Land of rich, dark soil, stretching from Virginia all the way to East Texas, the Black Belt is also the nation’s poorest region, with poverty most extreme in the Gulf States of Alabama, Mississippi, and Louisiana. Larry Copeland profiles Gainesville, Alabama, which has shrunk to 400 residents.
This former plantation country has seen tremendous out-migration for nearly a century. “It’s not any one thing,” says Joe Sumners, an Auburn University scholar of the region. “A lot of it is probably the legacy of slavery. The decline in the agriculture economy. The lack of jobs. It’s sort of a cycle of problems. Once people leave, you lose the tax base.”

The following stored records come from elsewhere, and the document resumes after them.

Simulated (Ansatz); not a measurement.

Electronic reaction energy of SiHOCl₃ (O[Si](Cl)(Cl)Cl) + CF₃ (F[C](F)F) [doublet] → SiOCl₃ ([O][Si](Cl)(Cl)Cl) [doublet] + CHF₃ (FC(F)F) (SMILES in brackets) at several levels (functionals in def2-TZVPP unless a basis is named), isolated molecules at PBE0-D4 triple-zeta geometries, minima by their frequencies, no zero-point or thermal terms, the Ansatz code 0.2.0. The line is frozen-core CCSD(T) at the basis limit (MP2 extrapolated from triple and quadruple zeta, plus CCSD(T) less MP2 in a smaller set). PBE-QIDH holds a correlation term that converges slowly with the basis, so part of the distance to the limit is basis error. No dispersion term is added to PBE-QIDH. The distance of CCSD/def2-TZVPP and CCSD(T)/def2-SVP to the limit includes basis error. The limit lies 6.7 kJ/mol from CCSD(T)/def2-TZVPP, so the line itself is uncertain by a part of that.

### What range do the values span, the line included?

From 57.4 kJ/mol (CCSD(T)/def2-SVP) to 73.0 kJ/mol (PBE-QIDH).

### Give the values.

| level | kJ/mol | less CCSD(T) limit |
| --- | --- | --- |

Copeland’s piece in USA Today notes that it wasn’t until the 1980s that African-Americans, who make up the majority in much of this region, gained political control. “In many places, they have proved as ineffective in addressing the region’s ills as their white predecessors,” he writes. Yet some like Edmund Bell, a Baptist pastor and now circuit court clerk in Sumter County, Alabama, see reason for hope.
“We’ve established some dialogue,” he says of a new weekly prayer breakfast that brings whites and blacks together in Gainesville. “But in establishing dialogue, you have to be honest,” Bell says. “What our parents didn’t deal with, we have to deal with.”